-1

Using the below html I would like to pull 2 bits of data out and add them into a list in python. each bold text his a horse name and following that is the comments.

<div id="ANALYSIS" class="tabContent tabSelected">A weak handicap that looked wide open.
  <br>
  <br> <b class="black">LADY MAKFI</b> showed vastly improved form to shed her maiden tag on this seasonal debut for a new yard. The filly offered little for Tony Martin last year, but did show some ability on her debut and is evidently capable when fresh.
  She saw it out well and it´ll be interesting to see how she copes with a rise.
  <br>
  <br> <b class="black">Weardiditallgorong</b> went down fighting over this longer trip and probably improved again on her last-time-out second at Bath. This was her best effort yet on the AW.
  <br>
  <br> <b class="black">Chauvelin</b>, in second-time blinkers, turned in his most encouraging effort for some time and is certainly well treated on his best form.
  <br>
  <br> <b class="black">Happy Jack</b> not for the first time travelled easily until making heavy weather of it when asked for his effort. [David Orton]
  <br>
  <br>
  <div id="resultRaceReport" class="hide"></div>
</div>

from the above output i would like it to look like the following

[LADY MAKFI, showed vastly improved form to shed her maiden tag on this seasonal debut for a new yard. The filly offered little for Tony Martin last year, but did show some ability on her debut and is evidently capable when fresh. She saw it out well and it´ll be interesting to see how she copes with a rise.]

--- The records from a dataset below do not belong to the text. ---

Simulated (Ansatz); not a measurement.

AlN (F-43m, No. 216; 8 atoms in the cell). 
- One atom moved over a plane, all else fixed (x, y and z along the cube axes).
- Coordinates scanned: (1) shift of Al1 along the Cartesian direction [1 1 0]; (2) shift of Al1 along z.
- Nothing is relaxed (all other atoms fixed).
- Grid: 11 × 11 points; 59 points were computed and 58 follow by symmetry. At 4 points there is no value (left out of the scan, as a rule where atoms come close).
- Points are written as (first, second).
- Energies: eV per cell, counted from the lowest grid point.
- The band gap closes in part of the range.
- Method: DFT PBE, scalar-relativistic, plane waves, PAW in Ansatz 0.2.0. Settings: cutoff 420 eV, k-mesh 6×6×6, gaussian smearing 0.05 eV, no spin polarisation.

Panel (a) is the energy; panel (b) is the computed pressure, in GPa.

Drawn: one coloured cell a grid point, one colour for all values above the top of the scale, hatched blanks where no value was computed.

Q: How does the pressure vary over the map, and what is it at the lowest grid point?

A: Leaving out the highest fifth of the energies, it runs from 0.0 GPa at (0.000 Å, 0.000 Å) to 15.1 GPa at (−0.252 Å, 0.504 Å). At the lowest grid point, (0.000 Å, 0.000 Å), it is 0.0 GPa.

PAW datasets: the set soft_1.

[Weardiditallgorong, went down fighting over this longer trip and probably improved again on her last-time-out second at Bath. This was her best effort yet on the AW.]

[Chauvelin, in second-time blinkers, turned in his most encouraging effort for some time and is certainly well treated on his best form.]

[Happy Jack, not for the first time travelled easily until making heavy weather of it when asked for his effort. [David Orton]]

but im just not sure how to get the desired output (more the logic behind it)

I currently use lxml to scrape content and would need to match the bold (horses name) against my table so I can add the comments (text after the bold) to my database

Padraic Cunningham
  • 176,452
  • 29
  • 245
  • 321
emma perkins
  • 749
  • 1
  • 10
  • 28

2 Answers2

2

using lxml:

h = """<div id="ANALYSIS" class="tabContent tabSelected">A weak handicap that looked wide open.<br><br> <b class="black">LADY MAKFI</b> showed vastly improved form to shed her maiden tag on this seasonal debut for a new yard. The filly offered little for Tony Martin last year, but did show some ability on her debut and is evidently capable when fresh. She saw it out well and it´ll be interesting to see how she copes with a rise.<br><br> <b class="black">Weardiditallgorong</b> went down fighting over this longer trip and probably improved again on her last-time-out second at Bath. This was her best effort yet on the AW.<br><br> <b class="black">Chauvelin</b>, in second-time blinkers, turned in his most encouraging effort for some time and is certainly well treated on his best form.<br><br> <b class="black">Happy Jack</b> not for the first time travelled easily until making heavy weather of it when asked for his effort. [David Orton]<br><br> <div id="resultRaceReport" class="hide"></div></div>"""

from lxml import html

x = html.fromstring(h)

div = x.xpath("//*[@id='ANALYSIS']")[0]

# find bold tags by class name
for b in div.xpath(".//b[@class='black']"):
    # get bold text
    print(b.text)
    # get text between current bold up to next br tag.
    print(b.xpath("./following::text()[1]"))

Would give you:

LADY MAKFI
[u' showed vastly improved form to shed her maiden tag on this seasonal debut for a new yard. The filly offered little for Tony Martin last year, but did show some ability on her debut and is evidently capable when fresh. She saw it out well and it\xc2\xb4ll be interesting to see how she copes with a rise.']
Weardiditallgorong
[' went down fighting over this longer trip and probably improved again on her last-time-out second at Bath. This was her best effort yet on the AW.']
Chauvelin
[', in second-time blinkers, turned in his most encouraging effort for some time and is certainly well treated on his best form.']
Happy Jack
[' not for the first time travelled easily until making heavy weather of it when asked for his effort. [David Orton]']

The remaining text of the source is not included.